However, Reda fail(s) to teach determining a first input frame corresponding to a first frame included in a first video and a first target frame corresponding to a second frame included in a second video based on one or more alignments between the first frame and the second frame; training the machine learning model based on one or more losses associated with the first output frame and the first target frame, wherein the machine learning model is trained to enhance visual quality of frames in a video in the absence of a master copy of the video, wherein training the machine learning model comprises: performing a first training stage that trains the machine learning model based on the one or more losses; and after the first training stage is complete, performing a second training stage on the machine learning model, in conjunction with training another machine learning model that distinguishes between frames generated by the machine learning model and frames in the second video, based on a combination of the one or more losses and the one or more additional losses.

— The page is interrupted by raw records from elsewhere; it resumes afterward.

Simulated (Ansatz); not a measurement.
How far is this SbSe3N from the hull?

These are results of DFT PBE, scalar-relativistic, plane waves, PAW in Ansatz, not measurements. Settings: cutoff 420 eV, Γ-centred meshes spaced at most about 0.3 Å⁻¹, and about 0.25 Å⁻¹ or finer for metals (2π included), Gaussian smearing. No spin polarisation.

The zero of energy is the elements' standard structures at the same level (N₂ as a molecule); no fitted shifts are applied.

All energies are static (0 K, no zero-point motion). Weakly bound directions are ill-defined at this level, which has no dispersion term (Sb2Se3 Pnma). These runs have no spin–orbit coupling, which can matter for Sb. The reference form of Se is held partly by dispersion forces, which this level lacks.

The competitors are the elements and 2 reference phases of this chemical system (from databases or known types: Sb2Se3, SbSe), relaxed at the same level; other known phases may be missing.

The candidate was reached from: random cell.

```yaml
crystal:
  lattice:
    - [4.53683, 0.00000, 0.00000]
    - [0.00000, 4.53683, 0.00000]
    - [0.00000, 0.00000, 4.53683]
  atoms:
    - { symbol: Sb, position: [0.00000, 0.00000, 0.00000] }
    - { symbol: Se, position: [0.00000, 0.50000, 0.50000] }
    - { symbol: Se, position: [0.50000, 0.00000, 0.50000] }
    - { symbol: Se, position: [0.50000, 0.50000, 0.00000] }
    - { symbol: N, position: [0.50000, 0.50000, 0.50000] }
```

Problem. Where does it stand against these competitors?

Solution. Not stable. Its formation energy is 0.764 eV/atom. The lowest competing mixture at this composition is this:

Xie, working in the same field of endeavor, teaches: determining a first input frame corresponding to a first frame included in a first video and a first target frame corresponding to a second frame included in a second video based on one or more alignments between the first frame and the second frame (See Xie, ¶ [0064], Step S101: performing a time alignment operation of a first video signal to a second video signal according to time association information).
Thus, it would have been obvious to one of ordinary skills in the art before the effective filing date of the claimed invention to modify Reda’s reference to determining a first input frame corresponding to a first frame included in a first video and a first target frame corresponding to a second frame included in a second video based on one or more alignments between the first frame and the second frame based on the method of Xie’s reference. The suggestion/motivation would have been to achieve accurate time mapping and point-by-point alignment between video images (See Xie, ¶ [0005–0008, 0050]).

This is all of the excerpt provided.